Question for @derekbruening: Is changing HEAP_ALIGNMENT to 8 on ARM the right approach here?

(Since DynamoRIO has been broken on 32-bit ARM hardware since 2019 there's perhaps not a huge amount of interest in it so we probably can't invest a huge amount of effort into it so an easy fix would be preferred!)

egrimley-arm avatar Dec 13 '24 09:12 egrimley-arm

Question for @derekbruening: Is changing HEAP_ALIGNMENT to 8 on ARM the right approach here?

Maybe that is the simplest rather than having to find all C++ uses and replacing with __wrap_malloc(). Hopefully the DR allocator code just works if the alignment define is changed...
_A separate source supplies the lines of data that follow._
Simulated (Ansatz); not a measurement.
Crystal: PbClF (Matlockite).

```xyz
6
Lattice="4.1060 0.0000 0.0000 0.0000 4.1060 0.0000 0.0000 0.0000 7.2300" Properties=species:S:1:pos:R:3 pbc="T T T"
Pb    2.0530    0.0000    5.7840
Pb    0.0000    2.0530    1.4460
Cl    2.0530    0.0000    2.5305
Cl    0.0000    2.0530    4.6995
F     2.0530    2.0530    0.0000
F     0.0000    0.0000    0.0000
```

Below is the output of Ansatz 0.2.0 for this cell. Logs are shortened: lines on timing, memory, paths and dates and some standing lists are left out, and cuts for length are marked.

derekbruening avatar Dec 13 '24 20:12 derekbruening

With 73b1df12b3484032045e07923668a7c834511469 plus a few changes that have not yet been merged, namely:

  • Changing HEAP_ALIGNMENT to 8 (see above)
  • Disabling DEBUG_ASSERT (#7132)
  • Fixing drreg.c (I have a draft PR)

in an AArch32 Debian 10 container under a 64-bit 5.4.47 Linux kernel running on Cortex-A72 I got 47 tests failed out of 298:

          4 - tool.drcacheoff.raw2trace_unit_tests (Failed)
          5 - tool.scheduler.unit_tests (Child aborted)
          8 - tool.drcacheoff.trace_interval_analysis_unit_tests (Failed)
          9 - tool.drcacheoff.analysis_unit_tests (Timeout)
         20 - code_api|linux.sigaction.native (Failed)
         85 - code_api|linux.sigmask (Failed)
         89 - code_api|linux.fib-conflict (Failed)
         90 - code_api|linux.fib-conflict-early (Failed)
         93 - code_api|linux.vfork (Failed)
         94 - code_api|linux.thread-reset (Failed)
        100 - code_api|pthreads.pthreads_fork_FLAKY (Failed)
        116 - code_api|client.detach_test (Timeout)
        120 - code_api|client.file_io (Failed)
        129 - code_api|client.drmgr-test (Failed)
        136 - code_api|client.drbbdup-drwrap-test (Failed)
        140 - code_api|client.drreg-test (Failed)
        141 - code_api|client.drreg-end-restore (Failed)
        154 - code_api|client.drutil-test (Failed)
        172 - code_api|sample.statecmp (Failed)
        194 - code_api|tool.drcachesim.delay-global (Failed)
        213 - code_api|tool.drcacheoff.raw-zlib (Failed)
        217 - code_api|tool.drcacheoff.multiproc (Timeout)
        225 - code_api|tool.drcacheoff.sysnums (Failed)
        229 - code_api|tool.drcacheoff.max-global (Failed)
        235 - code_api|tool.drcacheoff.windows-invar (Failed)
        253 - code_api|tool.drcacheoff.invariant_checker (Failed)
        254 - code_api|tool.drcacheoff.invariant_checker_pthreads (Failed)
        255 - code_api|tool.histogram.offline (Failed)
        256 - code_api|tool.record_filter (Failed)
        257 - code_api|tool.record_filter_bycore_uni (Failed)
        258 - code_api|tool.record_filter_bycore_multi (Failed)
        259 - code_api|tool.drcachesim.drstatecmp-delay-simple (Failed)
        260 - code_api|tool.drcacheoff.drstatecmp-delay-simple (Failed)
        263 - code_api|tool.drcacheoff.getretaddr_record_replace_retaddr (Failed)
        272 - code_api|client.drwrap-test-detach (Failed)
        274 - code_api|api.disA32 (Failed)
        276 - code_api|api.startstop (Failed)
        277 - code_api|api.detach (Failed)
        278 - code_api|api.detach_spawn_FLAKY (Failed)
        279 - code_api|api.detach_spawn_stress_FLAKY (Failed)
        289 - code_api|api.static_sideline_FLAKY (Failed)
        293 - code_api|api.thread_churn (Failed)
        294 - code_api|tool.drcacheoff.legacy (Failed)
        295 - code_api|tool.drcacheoff.func_view_noret (Failed)
        296 - code_api|tool.drcacheoff.altbindir (Failed)
        297 - code_api|tool.drcacheoff.legacy-int-offs (Failed)
        298 - no_code_api,no_intercept_all_signals|linux.sigaction (Failed)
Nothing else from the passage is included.